Into The Woods

By on 13 February, 2014 in Art, Fun, Greg Thornton with 0 Comments

You Have To Every Now And Then.”

Stephen Sondheim

“The realm of fairy-story is wide and deep and high and filled with many things: all manner of beasts and birds are found there; shoreless seas and stars uncounted; beauty that is an enchantment, and an ever-present peril; both joy and sorrow as sharp as swords.” 
J.R.R. Tolkien

The 2014 Season at The Cloverdale Playhouse opens today with one of the great pieces of musical theater, “Into the Woods.” The incomparable Stephen Sondheim joins his music and lyrics with a wonder-filled book by James Lapine, giving the audience an enchanted and exhilarating experience. We are truly thrilled to be presenting this award-winning musical and are even more blessed to have an amazing group of artists gracing our stage in this production. Two of the actors in this wonderful cast joined me for this discussion about theater, fairy tales, and their own particular treks into the woods.

Matthew Walter, who plays the role of Jack (among other roles) in “Into the Woods,” was part of the wonderful cast in our sold-out run of “Cabaret” last season.

Emily Lowder Wootten, who plays the Baker’s Wife, was in the very first project the Playhouse ever did — “The Sure Thing” by David Ives. She has also been part of the company of “Irish Voices” and “Southern Voices.”

Greg Thornton: Let’s talk a bit about working on a Stephen Sondheim musical. One of the things, among many things, that he does is to make a song “actable.” I think this is a rare gift. Do you find his music more engaging because of that element?

Matthew Walter: Sondheim writes with such a unique style. He allows the actor to effortlessly act and sing at the same time. There is no need to deliberate the situation that you are singing about. Sondheim does that for you. His writing approach drives the actor and helps to build an engaging atmosphere for the audience.

Emily Lowder Wootten: Without a doubt! At our very first group rehearsal, we read through the entire musical, start to finish, without singing or playing a bit of music. We read the lyrics to the songs as if they were simply lines in the script, and that is in fact what they are when you’re working with Sondheim. I walked away from that rehearsal with an entirely new appreciation and understanding of the story and the characters. The songs have not been placed in the musical simply because it was time for another song; they have a purpose. And Sondheim doesn’t just rely on words and pretty music to tell the story. He is constantly changing keys, time signatures, the use of flats, sharps, and rests to convey what the character is experiencing at that moment. So as an actor, these songs are a dream to work on! It’s hard work. It’s vocally, mentally, and emotionally challenging, but the reward is getting it right in the end. Because when it’s done correctly, it sounds marvelous!

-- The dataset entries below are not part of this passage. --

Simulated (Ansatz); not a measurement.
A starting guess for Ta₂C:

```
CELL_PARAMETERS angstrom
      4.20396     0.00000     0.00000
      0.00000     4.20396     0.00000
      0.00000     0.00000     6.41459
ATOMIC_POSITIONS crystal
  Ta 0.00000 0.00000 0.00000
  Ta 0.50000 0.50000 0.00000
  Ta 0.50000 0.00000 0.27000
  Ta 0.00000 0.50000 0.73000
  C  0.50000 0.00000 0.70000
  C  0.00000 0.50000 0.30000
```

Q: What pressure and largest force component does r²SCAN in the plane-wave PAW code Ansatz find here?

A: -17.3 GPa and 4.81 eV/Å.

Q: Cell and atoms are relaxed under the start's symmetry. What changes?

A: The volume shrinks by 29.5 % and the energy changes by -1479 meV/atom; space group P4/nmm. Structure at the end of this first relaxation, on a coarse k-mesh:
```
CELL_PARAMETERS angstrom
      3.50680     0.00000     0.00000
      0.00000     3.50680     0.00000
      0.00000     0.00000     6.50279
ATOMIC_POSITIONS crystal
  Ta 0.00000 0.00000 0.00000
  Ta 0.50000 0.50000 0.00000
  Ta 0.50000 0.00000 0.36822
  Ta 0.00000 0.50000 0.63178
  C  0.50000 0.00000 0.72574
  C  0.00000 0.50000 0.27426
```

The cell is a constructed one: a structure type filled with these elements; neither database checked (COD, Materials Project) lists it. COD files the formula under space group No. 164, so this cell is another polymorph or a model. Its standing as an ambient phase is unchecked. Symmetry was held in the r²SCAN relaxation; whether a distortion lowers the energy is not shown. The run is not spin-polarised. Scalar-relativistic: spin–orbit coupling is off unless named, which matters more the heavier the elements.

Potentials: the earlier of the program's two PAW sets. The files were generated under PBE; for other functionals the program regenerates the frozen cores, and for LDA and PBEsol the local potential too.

Thornton: There are so many wonderful “tales” being told in this musical. And so many of them intersect, in places you would least expect them. Does that provide a more exciting kind of storytelling for you?

Walter: When you were young, you may have been told many “tales” that you still remember to this day, such as Jack and the Bean Stalk, Rapunzel, Little Red Riding Hood, or Cinderella. I always thought of these “tales” as independent pieces. So, to see these stories put together as a single piece of work is commendable. Sondheim merely filled in the empty spaces of each “tale” by creating his own bridges. He brought a new sense of wonder and excitement, while still holding true to “tales.”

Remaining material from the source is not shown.